Complex quantum systems exhibit phenomena of coherent quantum mechanics often combined with statistical properties and classical chaos. Prominent exponents are mesoscopic systems building a bridge between microscopic objects such as atoms and macroscopic, traditional condensed matter systems. Charge transport through quantum systems of mesoscopic to molecular scales in particular, ballistic nanostructures, quantum dots, graphene and single molecules is the focus of our research.

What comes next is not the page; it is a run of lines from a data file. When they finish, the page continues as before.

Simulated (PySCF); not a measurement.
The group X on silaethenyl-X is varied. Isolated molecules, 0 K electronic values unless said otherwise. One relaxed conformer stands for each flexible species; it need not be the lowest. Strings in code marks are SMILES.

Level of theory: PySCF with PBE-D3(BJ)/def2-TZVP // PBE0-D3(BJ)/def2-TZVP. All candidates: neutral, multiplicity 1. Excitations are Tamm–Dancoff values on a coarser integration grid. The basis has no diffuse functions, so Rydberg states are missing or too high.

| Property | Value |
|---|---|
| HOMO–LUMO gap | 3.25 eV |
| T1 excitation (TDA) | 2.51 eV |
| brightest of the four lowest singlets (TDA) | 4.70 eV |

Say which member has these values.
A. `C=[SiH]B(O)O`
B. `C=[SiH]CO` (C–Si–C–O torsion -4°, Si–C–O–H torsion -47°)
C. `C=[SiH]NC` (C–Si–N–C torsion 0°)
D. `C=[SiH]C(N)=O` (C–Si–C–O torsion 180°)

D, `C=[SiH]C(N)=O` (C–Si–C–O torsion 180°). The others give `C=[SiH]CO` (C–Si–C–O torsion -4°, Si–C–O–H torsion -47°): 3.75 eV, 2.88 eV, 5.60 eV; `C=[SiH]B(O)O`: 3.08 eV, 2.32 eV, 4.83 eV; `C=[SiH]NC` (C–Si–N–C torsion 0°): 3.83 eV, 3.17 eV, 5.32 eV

In the context of semiconductor-based spin-electronics, we are interested in spin effects in coherent charge transport under the influence of inhomogeneous magnetic fields or spin-orbit interactions. The coupling of orbital and spin degrees of freedom, combined with effects due to the finite system geometry, leads to novel effects in spin dynamics and relaxation: recently, we have demonstrated that the combination of a periodic potential and spin-orbit interactions in mesoscopic conductors with AC voltage provides spin-polarized currents, thus acting as a ”spin ratchet”.
Transport physics in graphene nanostructures has moved into focus of our research. Besides the treatment of the system boundary effects we are particularly interested in spin effects in graphene.
We also investigate the charge transport through single-molecule bridges between macroscopic conductors to learn how genuine molecular properties, such as vibrational degrees of freedom of the molecules, as well as interaction effects (Coulomb blockade), modify the conductance of molecular bridges. Our quantum transport calculations are carried out mostly in the context of the Landauer and Keldysh formalism with the aid of Green function methods.
Mesoscopic systems in the intermediate regime between micro- and macrophysics are ideal candidates for studying the interplay between classical and quantum mechanics; in particular, signatures of chaotic classical dynamics in the corresponding quantum system. By developing advanced semiclassical methods we managed to detect subtle correlations in classical dynamics which proved to be of key importance for the explanation of statistical properties of energy levels, as well as allow a consistent formulation of a semiclassical theory of the ballistic quantum transport.
At the gateway between atomic and mesoscopic physics we investigate the propagation of Bose-Einstein condensates through artificial atomic wave guides and cavities (“atom on a chip”). Nonlinearities in the equations describing the condensate dynamics lead to specific effects; for example, the “atom blockade” in the transmission through double-barriers, which was discovered by our group.